Chinese Restaurant Process Clustering using Pólya's urn scheme

I’ve written a CRP clustering model using Pólya’s urn scheme as described in this tutorial, and the DP Mixtures tutorial from the docs.

I think I’ve got the model down right at least in theory, but I don’t see any mixing. So obviously I’m still doing something wrong.

crpc-mix

The notebook can be found here.

I’d appreciate inputs on how to make this model work – a good starting place might be by figuring out a way to omit the max_tables by introducing pm.Potential, perhaps (?)

Thanks.

I came up with the following (working) code:

class CRPClustering(object):
    def __init__(self, size):
        self.size = size
        self.n_tables = 0
        self.table_assignments = T.zeros(size, dtype=int)
        self.p0 = np.random.random(self.size)
    
    def chinese_restaurant_process(self, alpha, max_tables=10):
        if self.size < 1: return None
        
        for customer in range(self.size):            
            if 1. * alpha / (alpha + customer) > self.p0[customer]:
                self.table_assignments = self.choose_unoccupied(customer)
            else:
                self.table_assignments = self.choose_occupied(customer)
        
        return T.extra_ops.to_one_hot(self.table_assignments, max_tables)
    
    def choose_unoccupied(self, customer):
        self.n_tables += 1
        return T.set_subtensor(self.table_assignments[customer], self.n_tables - 1)
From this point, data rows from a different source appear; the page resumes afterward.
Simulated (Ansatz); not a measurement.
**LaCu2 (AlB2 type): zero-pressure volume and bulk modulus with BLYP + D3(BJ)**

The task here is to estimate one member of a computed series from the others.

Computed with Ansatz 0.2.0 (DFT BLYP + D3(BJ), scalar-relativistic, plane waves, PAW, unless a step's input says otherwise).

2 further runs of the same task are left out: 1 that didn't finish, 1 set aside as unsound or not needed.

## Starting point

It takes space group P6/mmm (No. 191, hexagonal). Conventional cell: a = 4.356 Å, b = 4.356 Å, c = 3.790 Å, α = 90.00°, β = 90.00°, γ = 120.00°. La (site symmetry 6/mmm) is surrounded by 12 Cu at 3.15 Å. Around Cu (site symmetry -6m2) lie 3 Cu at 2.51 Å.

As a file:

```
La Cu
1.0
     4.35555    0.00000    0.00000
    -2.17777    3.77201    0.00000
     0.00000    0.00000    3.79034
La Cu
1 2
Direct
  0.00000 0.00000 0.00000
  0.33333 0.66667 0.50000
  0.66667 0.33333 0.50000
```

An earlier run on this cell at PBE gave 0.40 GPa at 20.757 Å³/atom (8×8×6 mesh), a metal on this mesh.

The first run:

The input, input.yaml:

    def choose_occupied(self, customer):
        p = np.unique(self.table_assignments[:customer].eval(), return_counts=True)[1] / customer
        random_assignment = np.random.choice(self.n_tables, p=p)
        return T.set_subtensor(self.table_assignments[customer], random_assignment)

I had previously assumed theano.tensor.set_subtensor is an in-place operation, without referring to the docs first.

Although now I need help in figuring out how to parameterize alpha as before (I had to assign a fixed value for this to work). I tried re-writing everything above in theano, but I kept running into errors because using theano.tensor.switch does not evaluate lazily. Worse still, theano.ifelse.ifelse also does not evaluate lazily when test values are involved as with PyMC3.